The fourth possibility is one that until recently I would have said was unthinkable in the United States of America: a military coup, or at least a refusal by military leaders to obey certain orders.
The principle of civilian control of the military has been deeply internalized by the U.S. military, which prides itself on its nonpartisan professionalism. What’s more, we know that a high-ranking lawbreaker with even a little subtlety can run rings around the uniformed military. During the first years of the George W. Bush administration, for instance, formal protests from the nation’s senior-most military lawyers didn’t stop the use of torture. When military leaders objected to tactics such as waterboarding, the Bush administration simply bypassed the military, getting the CIA and private contractors to do their dirty work.
But Trump isn’t subtle or sophisticated: He sets policy through rants and late-night tweets, not through quiet hints to aides and lawyers. He’s thin-skinned, erratic, and unconstrained — and his unexpected, self-indulgent pronouncements are reportedly sending shivers through even his closest aides.
What would top U.S. military leaders do if given an order that struck them as not merely ill-advised, but dangerously unhinged? An order that wasn’t along the lines of “Prepare a plan to invade Iraq if Congress authorizes it based on questionable intelligence,” but “Prepare to invade Mexico tomorrow!” or “Start rounding up Muslim Americans and sending them to Guantánamo!” or “I’m going to teach China a lesson — with nukes!”

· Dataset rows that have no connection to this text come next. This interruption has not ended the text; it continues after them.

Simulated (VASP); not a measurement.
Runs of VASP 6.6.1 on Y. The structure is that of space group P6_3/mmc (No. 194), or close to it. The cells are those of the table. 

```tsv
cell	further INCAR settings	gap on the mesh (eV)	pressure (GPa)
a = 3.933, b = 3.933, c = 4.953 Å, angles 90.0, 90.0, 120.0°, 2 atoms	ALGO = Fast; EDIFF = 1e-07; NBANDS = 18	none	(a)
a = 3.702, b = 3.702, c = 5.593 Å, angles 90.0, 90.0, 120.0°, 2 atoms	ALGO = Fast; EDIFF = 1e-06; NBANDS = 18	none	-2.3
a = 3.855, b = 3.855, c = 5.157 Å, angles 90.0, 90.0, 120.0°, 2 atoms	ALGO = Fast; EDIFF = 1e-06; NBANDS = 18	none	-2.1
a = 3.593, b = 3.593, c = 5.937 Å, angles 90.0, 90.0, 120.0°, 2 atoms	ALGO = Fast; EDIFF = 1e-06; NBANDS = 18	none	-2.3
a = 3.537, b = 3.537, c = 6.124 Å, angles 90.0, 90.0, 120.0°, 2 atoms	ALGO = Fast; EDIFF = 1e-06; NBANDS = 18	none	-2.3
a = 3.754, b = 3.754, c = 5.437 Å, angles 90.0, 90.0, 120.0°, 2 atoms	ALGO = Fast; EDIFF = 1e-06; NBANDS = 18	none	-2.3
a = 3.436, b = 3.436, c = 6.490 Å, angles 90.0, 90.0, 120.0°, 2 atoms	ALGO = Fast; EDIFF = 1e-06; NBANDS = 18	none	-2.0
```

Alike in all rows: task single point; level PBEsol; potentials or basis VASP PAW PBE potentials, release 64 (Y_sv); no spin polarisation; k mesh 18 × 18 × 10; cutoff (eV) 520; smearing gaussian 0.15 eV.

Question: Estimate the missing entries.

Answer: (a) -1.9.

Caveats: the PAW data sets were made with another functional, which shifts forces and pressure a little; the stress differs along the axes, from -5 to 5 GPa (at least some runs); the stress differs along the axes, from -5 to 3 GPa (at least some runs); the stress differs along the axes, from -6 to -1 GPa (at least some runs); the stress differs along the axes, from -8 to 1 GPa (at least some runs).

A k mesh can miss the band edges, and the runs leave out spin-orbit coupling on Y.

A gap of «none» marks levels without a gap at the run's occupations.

It’s impossible to say, of course. The prospect of American military leaders responding to a presidential order with open defiance is frightening — but so, too, is the prospect of military obedience to an insane order. After all, military officers swear to protect and defend the Constitution of the United States, not the president. For the first time in my life, I can imagine plausible scenarios in which senior military officials might simply tell the president: “No, sir. We’re not doing that,” to thunderous applause from the New York Times editorial board.
Brace yourselves. One way or another, it’s going to be a wild few years.